Amendment 72, tabled by the noble Baroness, Lady Campbell of Surbiton, is about monitoring duty and seeks to halt the changes to Section 12 of the 2006 Act. I reiterate the point I made in Committee that this change is being made to ensure that the commission reports on progress against its core equality and human rights duties. It is a consequence of the changes that we are making to remove Section 3. It will also amend the reporting cycle from three to five years. As I also stated in Committee, I should like to be clear that there is nothing to stop the commission reporting more frequently if it wishes to do so. Our change would simply reduce the risks of overburdening the commission with reporting obligations and of it being unable to fulfil its duty of monitoring progress adequately.

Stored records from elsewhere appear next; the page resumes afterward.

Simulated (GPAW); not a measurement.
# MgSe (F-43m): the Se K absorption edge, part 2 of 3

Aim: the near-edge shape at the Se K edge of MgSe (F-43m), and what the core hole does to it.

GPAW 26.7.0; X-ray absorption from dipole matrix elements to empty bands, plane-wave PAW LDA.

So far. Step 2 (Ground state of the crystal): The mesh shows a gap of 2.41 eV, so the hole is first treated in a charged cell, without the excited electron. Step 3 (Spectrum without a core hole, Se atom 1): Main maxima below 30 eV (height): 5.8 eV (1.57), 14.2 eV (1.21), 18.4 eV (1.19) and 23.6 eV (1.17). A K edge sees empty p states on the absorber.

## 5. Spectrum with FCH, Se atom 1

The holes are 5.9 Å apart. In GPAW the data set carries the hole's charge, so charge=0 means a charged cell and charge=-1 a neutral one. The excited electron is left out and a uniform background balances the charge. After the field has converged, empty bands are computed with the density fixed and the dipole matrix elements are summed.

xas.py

The commission has had a difficult birth, but it has also done some good work. I believe that, with a clarified legislative mandate, the commission will continue to promote equality of opportunity, tackle discrimination and protect and promote human rights. It will be able to do so more effectively than before and so will gain the respect we all want it to have as our equality body and national human rights institution.
I hope that, in responding in this way to the noble Baroness and all noble Lords who have contributed to the debate, I have given an assurance of what we expect from the commission as well as of the importance we attach to it and to the work it does. I hope that I have also been able to give the noble Baroness the assurance she needs that, in making these changes, we believe the result will be that the commission will be able to exercise its responsibilities more effectively than it has been able to until now.